Apache Beam Pocket Book
Unified batch & streaming • SDKs (Python/Java) • Windows & triggers • IO connectors • Runners • Testing & ops
1) What is Apache Beam?
Apache Beam is a unified programming model for defining data processing pipelines once and executing them on multiple runners (Dataflow, Spark, Flink, Direct). It supports batch and streaming with the same abstractions.
# Install Python SDK
pip install apache-beam[gcp] # add extras as needed
2) Core Concepts
- PCollection: distributed dataset (bounded or unbounded).
- PTransform: operation on PCollections (ParDo, GroupByKey, Combine).
- Pipeline: container that runs transforms on a runner.
- Windowing & Triggers: group elements in time; decide when to emit.
3) Minimal Pipeline (Python)
import apache_beam as beam
with beam.Pipeline() as p:
(p
| "Read" >> beam.io.ReadFromText("input.txt")
| "Upper" >> beam.Map(str.upper)
| "Write" >> beam.io.WriteToText("out/prefix", file_name_suffix=".txt"))
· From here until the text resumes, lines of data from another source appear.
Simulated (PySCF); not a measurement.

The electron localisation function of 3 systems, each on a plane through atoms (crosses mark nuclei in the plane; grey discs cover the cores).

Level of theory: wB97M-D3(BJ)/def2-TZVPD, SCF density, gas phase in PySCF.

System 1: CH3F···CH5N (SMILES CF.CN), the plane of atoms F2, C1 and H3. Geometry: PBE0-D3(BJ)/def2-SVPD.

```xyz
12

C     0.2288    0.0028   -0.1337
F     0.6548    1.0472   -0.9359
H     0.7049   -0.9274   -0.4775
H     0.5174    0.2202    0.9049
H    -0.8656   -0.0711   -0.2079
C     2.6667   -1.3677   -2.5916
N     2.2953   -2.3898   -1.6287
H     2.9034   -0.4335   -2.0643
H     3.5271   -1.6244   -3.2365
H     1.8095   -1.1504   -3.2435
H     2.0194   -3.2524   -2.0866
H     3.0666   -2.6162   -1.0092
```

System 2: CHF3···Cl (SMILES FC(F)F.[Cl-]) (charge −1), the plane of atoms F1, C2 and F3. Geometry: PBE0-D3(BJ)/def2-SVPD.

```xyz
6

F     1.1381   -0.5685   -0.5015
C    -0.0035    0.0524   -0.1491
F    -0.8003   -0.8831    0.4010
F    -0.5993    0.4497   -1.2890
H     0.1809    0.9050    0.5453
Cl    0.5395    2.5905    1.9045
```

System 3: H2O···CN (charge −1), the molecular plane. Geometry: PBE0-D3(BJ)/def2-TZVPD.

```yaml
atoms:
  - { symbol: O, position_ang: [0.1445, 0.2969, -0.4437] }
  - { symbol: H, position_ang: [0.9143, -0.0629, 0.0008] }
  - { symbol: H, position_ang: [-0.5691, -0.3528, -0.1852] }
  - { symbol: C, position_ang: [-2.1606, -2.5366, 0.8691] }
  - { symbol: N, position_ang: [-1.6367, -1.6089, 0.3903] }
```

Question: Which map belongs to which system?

4) Minimal Pipeline (Java)
// Maven deps: org.apache.beam:beam-sdks-java-core
Pipeline p = Pipeline.create();
p.apply(TextIO.read().from("input.txt"))
.apply(MapElements.into(TypeDescriptors.strings())
.via((String s) -> s.toUpperCase()))
.apply(TextIO.write().to("out/prefix").withSuffix(".txt"));
p.run().waitUntilFinish();
5) Common Transforms
- ParDo: general map/flatMap with rich context.
- GroupByKey/Combine: aggregations (sum, mean, custom).
- WindowInto: fixed/sliding/session windows for streaming.
- Side Inputs/Outputs: pass extra data; split outputs.
6) IO Connectors (Python)
lines = (p | beam.io.ReadFromPubSub(topic="projects/PROJ/topics/in")
| beam.Map(lambda b: b.decode("utf-8")))
(rows | beam.io.WriteToBigQuery(table="PROJ:DS.table",
write_disposition=beam.io.BigQueryDisposition.WRITE_APPEND))
Other common IOs: KafkaIO, JDBCIO, GCS/S3, Elasticsearch, Parquet/Avro.
7) Fixed & Sliding Windows
events | beam.WindowInto(beam.window.FixedWindows(60)) # 1-min fixed
events | beam.WindowInto(beam.window.SlidingWindows(300, 60)) # 5-min slide every 1-min
Use sessions to group bursts separated by gaps.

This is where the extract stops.